What happened

After the company released its third-quarter earnings report over the weekend, Berkshire Hathaway (BRK.A -0.34%) (BRK.B -0.01%) shares are getting a warm reception from Wall Street, rising about 5% as of 3:15 p.m. EST on Monday.

On Saturday, the company reported that its operating earnings doubled in the third quarter. Its quarterly filing revealed that its longtime CEO, Warren Buffett, may see its shares as cheaply priced.

So what

Berkshire Hathaway's blowout quarter wasn't entirely unexpected. It had the benefit of lapping a dismal third quarter of 2017, when its insurance companies were hard hit by a devastating hurricane season. Its insurers fared better this year than last, earning underwriting profits of $441 million versus underwriting losses of $1.44 billion in the year-ago period.

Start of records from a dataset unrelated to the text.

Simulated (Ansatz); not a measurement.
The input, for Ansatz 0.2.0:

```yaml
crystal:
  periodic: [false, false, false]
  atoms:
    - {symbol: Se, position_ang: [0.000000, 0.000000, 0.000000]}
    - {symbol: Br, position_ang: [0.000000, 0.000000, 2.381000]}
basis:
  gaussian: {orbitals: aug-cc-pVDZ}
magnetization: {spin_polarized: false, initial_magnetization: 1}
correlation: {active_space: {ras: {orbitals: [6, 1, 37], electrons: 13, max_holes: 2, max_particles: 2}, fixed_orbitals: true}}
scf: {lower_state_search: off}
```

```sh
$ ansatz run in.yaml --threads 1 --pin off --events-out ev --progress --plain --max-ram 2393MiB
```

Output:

Warren Buffett at a shareholders meeting.

Image source: The Motley Fool.

The roughly $1.9 billion swing in its underwriting results accounts for much of the $3.4 billion increase in operating profit year over year. Taxes also played a very important role. Since Berkshire generates the bulk of its profits from domestic operations, the company is one of the biggest beneficiaries of a lower tax rate on corporate profits. The statutory corporate tax rate fell from 35% in 2017 to 22% in 2018.

Wall Street may be most pleased by evidence that the so-called Oracle of Omaha may see Berkshire's shares as cheaply priced. The company's quarterly filing revealed that Berkshire spent about $928 million buying back stock over a span of 14 trading days during the third quarter. It repurchased Class B shares of its stock at an average price of about $207 per share, just slightly above the $205.76 price at which shares closed on Friday, before the earnings report was released.

Now what

The market closely watches what Buffett thinks about stock prices, particularly when it involves shares of his own company. At the shareholders meeting in 2006, Buffett said that writing about his willingness to buy back stock in his 1999 letter to shareholders "eliminated the opportunity" to do so. The market bought the stock, and drove up the price, before Buffett could act.

Since Buffett is one of the greatest investors ever, and someone with a deep understanding of Berkshire's business, Wall Street is taking Berkshire's buybacks as a sign that shares of the company may be attractively priced.

It's not unusual for public companies to see their share prices surge when Berkshire buys their stock. But this case may be a little unusual, if only because Berkshire is buying shares of Berkshire.